A Treasury of Painting
Many paintings have been found in tombs. More have been found in Egypt than in any other ancient civilization. They have been well-preserved because of the dry climate and the pigments used. Blue was made from a carbonate of copper; green, from powdered malachite; red, from iron oxides; and black, from carbon or soot.
Although many paintings show conventional poses, some of the best pictures show expressions of intimacy, character, and movement. The subjects are shown as being youth, with a peaceful appearance. The face is portrayed in profile with one eye showing, having the pupil prominent. The front side of the torso is shown, while the legs and feet are in profile. When the body would in the future be brought back to life, it was important that the most important features were present – thus, the impossible pose.
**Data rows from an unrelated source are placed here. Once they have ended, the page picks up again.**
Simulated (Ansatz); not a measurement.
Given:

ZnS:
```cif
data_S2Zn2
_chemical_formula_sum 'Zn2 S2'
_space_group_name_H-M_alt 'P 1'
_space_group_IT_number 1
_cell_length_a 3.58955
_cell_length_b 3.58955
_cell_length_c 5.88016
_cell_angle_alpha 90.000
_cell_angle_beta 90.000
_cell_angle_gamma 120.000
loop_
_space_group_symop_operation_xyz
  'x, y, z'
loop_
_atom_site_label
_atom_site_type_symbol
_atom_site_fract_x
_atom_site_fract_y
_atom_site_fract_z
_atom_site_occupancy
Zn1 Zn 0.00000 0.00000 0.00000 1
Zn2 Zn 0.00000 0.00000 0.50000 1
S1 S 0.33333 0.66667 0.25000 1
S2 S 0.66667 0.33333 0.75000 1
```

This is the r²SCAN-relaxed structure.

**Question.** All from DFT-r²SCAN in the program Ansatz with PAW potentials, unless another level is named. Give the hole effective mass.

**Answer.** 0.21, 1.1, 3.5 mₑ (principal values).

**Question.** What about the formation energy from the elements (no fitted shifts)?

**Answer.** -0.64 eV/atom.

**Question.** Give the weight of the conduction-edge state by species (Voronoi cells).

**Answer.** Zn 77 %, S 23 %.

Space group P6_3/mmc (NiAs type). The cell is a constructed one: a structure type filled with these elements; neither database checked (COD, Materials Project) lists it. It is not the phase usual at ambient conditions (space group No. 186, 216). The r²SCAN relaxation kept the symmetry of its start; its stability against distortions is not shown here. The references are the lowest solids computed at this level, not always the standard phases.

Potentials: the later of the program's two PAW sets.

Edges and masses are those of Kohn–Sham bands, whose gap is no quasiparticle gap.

There were a number of standard scenes for tombs, and the owner of the tomb would make a choice in consultation with the painter. There was limited opportunity for innovation, especially for royalty and nobility.
Proportion and Harmony
Figures in painting and relief followed a standard rule of proportion. The basic unit was the fist. A grid was drawn up using this unit. The figure was arranged so that the hairline was eighteen units high, the shoulders six units across, the arm from the elbows four and one-half units, and the foot three units long. The same proportion as for a standing person was used for a sitting person. Similar grids were used for animals.
Since images were symbolic rather than naturalistic, the figures were given such props as headdresses and objects to carry to denote status or context. However, there was no way to show perspective.